Standard Protocols

Standards are an important part of the Trinsic product stack. Our vision is that people everywhere will have a digital identity that’s as legitimate as their real-world identity. In the real world, standards are a crucial part of identity. Why do you think that driver’s licenses from different states contain the same information? Or transcripts from different universities look the same? It’s because they’re based on standards that enable any party to trust it.

Standards make the world go round

Not to mention that open standards make good business. The ICP/IP protocol the internet runs on is an open standard that beat out the proprietary Microsoft protocols. HTTP is another standard – any browser can visit any website because of it. Bluetooth is another standard – any headphones can connect to any phone, which makes both the headphones and the phone more valuable as a result.

Standards enable us to interoperate with the community. If our competitors sell into the State of California to issue driver’s licenses, any of our partners can accept those licenses. What’s good for one competitor is good for the others.

Avoid vendor lock-in

Standards also enable us to avoid vendor lock-in. The State of California probably doesn’t want to force all its constituents to download a specific company’s app, it will want its citizens to have the freedom to choose from a variety of apps. It may help to imagine if the whole internet was run by Microsoft… and you had to have a Microsoft device in order to access government services. That wouldn’t fly, because at that point Microsoft would be a monopoly.
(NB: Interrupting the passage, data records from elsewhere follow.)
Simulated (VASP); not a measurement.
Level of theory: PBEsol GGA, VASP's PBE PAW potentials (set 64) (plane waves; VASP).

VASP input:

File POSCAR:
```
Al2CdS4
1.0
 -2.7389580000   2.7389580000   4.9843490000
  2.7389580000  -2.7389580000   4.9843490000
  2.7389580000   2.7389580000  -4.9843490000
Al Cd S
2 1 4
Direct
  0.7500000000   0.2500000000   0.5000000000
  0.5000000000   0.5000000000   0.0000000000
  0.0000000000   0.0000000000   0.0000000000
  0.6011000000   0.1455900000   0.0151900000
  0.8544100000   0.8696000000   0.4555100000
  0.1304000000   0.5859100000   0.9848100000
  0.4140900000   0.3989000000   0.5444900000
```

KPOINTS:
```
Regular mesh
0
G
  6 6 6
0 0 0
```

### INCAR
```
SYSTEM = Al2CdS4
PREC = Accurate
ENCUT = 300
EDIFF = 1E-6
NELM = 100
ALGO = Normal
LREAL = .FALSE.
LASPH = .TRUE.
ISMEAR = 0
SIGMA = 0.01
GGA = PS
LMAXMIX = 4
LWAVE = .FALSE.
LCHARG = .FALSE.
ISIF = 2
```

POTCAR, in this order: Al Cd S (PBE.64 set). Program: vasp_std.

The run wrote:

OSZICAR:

There are two kinds of standards that we are keenly interested in implementing to enable interoperability and avoid vendor lock-in: data model standards and protocol standards.

Data model standards

Computers are very precise, so it’s important they have a model for how data is structured. For an oversimplified example, if you had a database that stores data like this:

{name: “John Smith”, email: “[email protected]”, dob: “01/01/91”}

Then you will run in to problems if you try to insert the following into the database:

{e-mail: "[email protected]", date_of_birth: "01/01/1991", f_name: "John", zodiac: "aries"}

If you needed to share user databases with other people in an industry, you’d form a standards body (like the W3C or IEEE, etc.) to agree on what data will be collected, what order it appears in, how it’s spelled, punctuation, etc. The more specific the use case, the easier it is to standardize.

There are two fundamentally important standards that we use, both developed at the W3C:

  • Decentralized identifiers (DIDs): DIDs are the identifiers used in SSI. They don’t store any data. Think of them as a username, or a phone number, or an IP address, or any other identifier – except they don’t need a central registry to authorize them. In SSI, every person has a new DID for each relationship they have. And the issuers of credentials have a public DID with a reputation so verifiers can trust it.
  • Verifiable credentials (VCs): This is data that an issuer attests about you and signs with their DID. This same thing happens with the DMV in real life – they issue you a credential that others can verify is legit. Only now, there’s a digital version in addition to the plastic. VCs answer the question “says who?”.

Protocol standards

Once we’re using the same data model, we must figure out how to communicate. Theoretically, anyone could export their VCs out of their wallet, download them onto a thumb drive, and upload them into someone else's wallet (if it supports the VC data model) for verification. But clearly, using common protocols is better than that.

DID Communications (DIDComms)

DIDComm is an important standard protocol that lets a DID have secure communications with another DID. DIDComm started in Aries and recently moved to DIF.

Aries RFCs

The .NET implementation is a collection of implemented standards based on the Hyperledger Aries RFCs (Request for Comment) documents. This is a project that is meant to make apps and clients that can interact with a variety of distributed ledgers. All of the protocol specifications can be found in the aries-rfcs repo.

A protocol is a step-by-step process to accomplish a task. If it’s not followed exactly correctly by either side, the process will fail. For example, consider a university issuing a student ID to someone.

  1. School sends a credential offer to student
  2. Student responds with a credential request to the school to accept the credential
  3. School sends a issue credential to the student, which includes the credential

Note that people can decide which of these standards to follow and which to ignore. Trinsic and others don’t have to implement every Aries RFC. But if we implement a feature that can be done in a way that follows an RFC, we should follow the RFC to do so so that it’s interoperable with other implementations.